Journal of Political Risk, Vol. 3, No. 8, August 2015.

Kurdish people, living in Manchester (UK), protesting against the Turkish government for their lack of action against ISIS (also known as IS or ISIL) in the Syrian border town of Kobane. (Photo by Jonathan Nicholson/NurPhoto/Sipa USA)
Ambassador Curtin Winsor, Jr. Ph.D.
“We have a vital stake in a civilizational war,
(that is) inside someone else’s civilization.” -James Taub[i]
Islam, as a religious culture, is used to sanction war and terrorism by the Prophet Muhammad as he united the tribes of Arabia. Islamic civilization evolved to support the world’s most advanced centers of learning and science during the eight centuries following the end of the Roman Empire and through the medieval period in Europe.[i] Islam became a great culture and then it devolved, most recently, into the confusion and chaos of today’s Middle East. It is being manipulated by militant Islamists to sanctify the uses of violence and terrorism by an Islamic state. The outcome of this conflict will play an important role in the future of the United States and its relationship with the Middle East.

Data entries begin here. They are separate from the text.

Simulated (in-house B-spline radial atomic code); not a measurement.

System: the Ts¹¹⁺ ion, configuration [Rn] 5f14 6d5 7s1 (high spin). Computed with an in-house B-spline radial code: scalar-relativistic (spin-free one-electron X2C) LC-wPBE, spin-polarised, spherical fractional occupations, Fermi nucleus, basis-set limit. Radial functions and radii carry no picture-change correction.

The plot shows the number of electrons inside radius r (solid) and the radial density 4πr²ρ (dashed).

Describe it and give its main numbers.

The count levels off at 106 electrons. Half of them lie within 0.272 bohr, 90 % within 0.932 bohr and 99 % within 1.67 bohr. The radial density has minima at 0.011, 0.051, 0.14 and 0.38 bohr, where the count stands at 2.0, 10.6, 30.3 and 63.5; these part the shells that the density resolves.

Militant Islamists and their new Islamic State are presently using tactics of terror against Sunni Muslim peoples in the Middle East to force them to abandon secular aspects of their cultures and return to a totalitarian religious culture. Although this pivotal struggle is now taking place within someone else’s civilization, if the militant Islamists prevail in the Middle East, the struggle will become part of the United States’ struggle. The United States and the West will constantly be challenged by a ceaselessly aggressive and totalitarian religious culture. Such a threat to Western civilization would at least rival the West’s 20th century struggles with the Nazis and Communists.